Add and reduce on duplicated values

Question

I have a scatter chart (using apexchart) and I am trying to prepare my data (objects in an array) before adding it to the chart.

My problem is that I often have some data that can have the exact same values on the x and y axis. This means that they will overlap eachother and only one item will be shown.

I first added a simple solution by using Math.random() to each duplicated value, but this means that they will be repositioning slightly for each time the chart is updated, which will make the users confused.

So what I want to achieve is to add the same "jitter"/changes for each items all the time. So my thought is to do it like this:

       //1. The first three duplicates should add 0.05 to the x value. So it will say:
        
    item1.x = 10 //original value
    item2.x = 10.05
    item3.x = 10.1
    item4.x = 10.15
        
    //2. Then, If more duplicates than 3, the next 3 should reduce 0.05 of the original value:
    item5.x = 9.95
    item6.x = 9.90
    item7.x = 9.85

//If more than 7 items with the same value, then just use the original value.

How could be the best way to achieve this? Right now I have the duplicated values and I can add "jitter", but how can I make it so it keeps count and do as I want above?
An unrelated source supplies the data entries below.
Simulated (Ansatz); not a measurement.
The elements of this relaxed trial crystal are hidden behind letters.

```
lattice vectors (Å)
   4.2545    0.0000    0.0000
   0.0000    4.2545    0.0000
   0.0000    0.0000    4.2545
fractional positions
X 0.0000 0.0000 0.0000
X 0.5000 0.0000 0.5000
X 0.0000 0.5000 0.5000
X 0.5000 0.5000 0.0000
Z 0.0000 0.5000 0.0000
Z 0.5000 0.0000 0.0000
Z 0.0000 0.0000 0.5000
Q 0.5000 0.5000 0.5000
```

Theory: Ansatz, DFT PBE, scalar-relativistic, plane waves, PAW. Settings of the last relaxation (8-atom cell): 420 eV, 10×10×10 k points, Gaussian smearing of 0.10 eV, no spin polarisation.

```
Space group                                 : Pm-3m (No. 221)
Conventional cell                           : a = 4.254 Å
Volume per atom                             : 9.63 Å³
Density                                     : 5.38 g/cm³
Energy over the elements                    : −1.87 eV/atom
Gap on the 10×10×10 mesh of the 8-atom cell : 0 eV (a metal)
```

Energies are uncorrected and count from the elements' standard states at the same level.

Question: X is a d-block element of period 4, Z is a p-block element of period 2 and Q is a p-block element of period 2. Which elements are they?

I managed to filter out the duplicates, but then I got stuck:

 const duplicates = AllItems.filter((val, i, self) => self.findIndex(item => item.x == val.x && item.y == val.y) != i);

  

Any ideas?

Answer 1

Supposing to have this input vector:

coordinates = [{x:1,y:2},{x:1,y:2},{x:10,y:1},{x:1,y:2},{x:10,y:1}]

and this vector of deltas:

deltas = [0.05,0.1,0.15,-0.05,-0.1,-0.15]

this code retrieves the duplicates and then add the deltas to them (if there are more than 6 duplicates it add 0):

coordinates.map(
  (e,i,v) => {
    ret = !e.d
      ? v.reduce(
          (acc,d,j) => {
            if (!d.d && j != i && d.x === e.x && d.y === e.y) {
              d.d=1
              acc.push(d)
            } 
            return acc
          },
          []
        )
      : []
    e.d =1
    return ret
  }
)
.filter(e => e.length)
.forEach(e => e.forEach((c,i) => c.x += deltas[i] || 0))

The 'd' property, added to track duplicates, shall be removed:

coordinates.forEach(e => delete e.d)

The result is:

coordinates
(5) [{…}, {…}, {…}, {…}, {…}]
0: {x: 1, y: 2}
1: {x: 1.05, y: 2}
2: {x: 10, y: 1}
3: {x: 1.1, y: 2}
4: {x: 10.05, y: 1}
length: 5

Answer 2

Consider using Map built-in. It performs better in this case, since there are frequent additions and removals of key-value pairs.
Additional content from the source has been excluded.